Write “My mother never…” and then complete the sentence. List several things she never did. Build a story around the things she didn’t do. Focus on what they tell you about her personality, needs, situation, conflicts, fears, etc.

If need be, substitute a grandmother, aunt, or other female important in your life.

Writing Tip: Choose Your Readers Carefully

Writers often want someone to read a draft and give an opinion. Think twice. Or three times.

Family members generally fall into two categories: those who offer unconditional adulation, and those who are masters of the put-down. They are convenient but not always the best choice. Ask for comments primarily from other writers, or at least from experienced readers.

If you choose to belong to a critique group, choose peers who are of good heart–i.e.,no one is out to be top dog. The focus is on everyone making everyone else’s writing better, no competition.
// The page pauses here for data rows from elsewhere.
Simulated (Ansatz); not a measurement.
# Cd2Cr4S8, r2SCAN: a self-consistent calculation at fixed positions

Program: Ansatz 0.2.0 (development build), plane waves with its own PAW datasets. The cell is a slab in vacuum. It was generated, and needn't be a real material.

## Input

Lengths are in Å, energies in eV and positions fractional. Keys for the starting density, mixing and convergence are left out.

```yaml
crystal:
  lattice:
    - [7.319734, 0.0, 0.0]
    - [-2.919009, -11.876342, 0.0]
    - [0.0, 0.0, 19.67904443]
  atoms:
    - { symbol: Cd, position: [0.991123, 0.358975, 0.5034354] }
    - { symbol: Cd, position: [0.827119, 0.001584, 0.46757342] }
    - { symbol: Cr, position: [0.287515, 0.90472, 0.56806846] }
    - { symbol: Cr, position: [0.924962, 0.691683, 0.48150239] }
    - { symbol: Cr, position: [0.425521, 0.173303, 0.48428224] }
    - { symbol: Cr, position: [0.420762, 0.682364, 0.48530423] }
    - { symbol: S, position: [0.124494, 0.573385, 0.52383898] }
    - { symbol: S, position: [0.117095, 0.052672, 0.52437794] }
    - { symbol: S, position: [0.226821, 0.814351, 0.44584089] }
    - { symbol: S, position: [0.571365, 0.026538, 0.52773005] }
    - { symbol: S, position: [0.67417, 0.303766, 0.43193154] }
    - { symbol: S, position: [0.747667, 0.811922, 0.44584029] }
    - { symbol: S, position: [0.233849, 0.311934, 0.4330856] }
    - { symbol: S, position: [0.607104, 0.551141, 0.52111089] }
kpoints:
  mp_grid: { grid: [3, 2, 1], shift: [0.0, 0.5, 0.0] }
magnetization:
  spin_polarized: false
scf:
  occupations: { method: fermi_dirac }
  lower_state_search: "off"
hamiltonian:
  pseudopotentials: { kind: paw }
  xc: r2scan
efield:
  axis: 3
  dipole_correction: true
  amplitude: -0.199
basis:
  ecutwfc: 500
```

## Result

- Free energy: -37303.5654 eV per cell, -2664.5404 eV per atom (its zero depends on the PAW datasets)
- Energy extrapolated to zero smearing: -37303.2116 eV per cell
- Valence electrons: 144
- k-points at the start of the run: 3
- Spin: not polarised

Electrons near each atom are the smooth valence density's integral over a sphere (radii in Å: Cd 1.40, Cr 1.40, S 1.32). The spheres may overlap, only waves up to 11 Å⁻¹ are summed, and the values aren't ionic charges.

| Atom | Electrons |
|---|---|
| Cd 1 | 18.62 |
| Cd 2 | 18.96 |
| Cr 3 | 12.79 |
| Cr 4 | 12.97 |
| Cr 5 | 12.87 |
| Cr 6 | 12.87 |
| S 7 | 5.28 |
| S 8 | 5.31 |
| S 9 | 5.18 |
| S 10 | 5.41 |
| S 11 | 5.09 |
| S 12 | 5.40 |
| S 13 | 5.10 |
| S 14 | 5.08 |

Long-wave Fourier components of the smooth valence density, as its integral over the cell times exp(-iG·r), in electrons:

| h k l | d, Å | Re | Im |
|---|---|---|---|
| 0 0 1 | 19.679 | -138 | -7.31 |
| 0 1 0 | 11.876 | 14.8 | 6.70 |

Ask whoever comments on your work to be concrete, to identify specific instances to support any general statement. If the person says that you use strong verbs, ask for examples.

Get both positive and negative comments, and don’t defend your work. Getting feedback is not a debate. Your readers are responding to what is on the page, not what you were thinking or intending. Bring that up only if you are asking how to do it better.

And remember that suggestions are there for the taking–or not! But if there is a consensus on something–e.g., that the dialect is too heavy–ignore it at your own peril.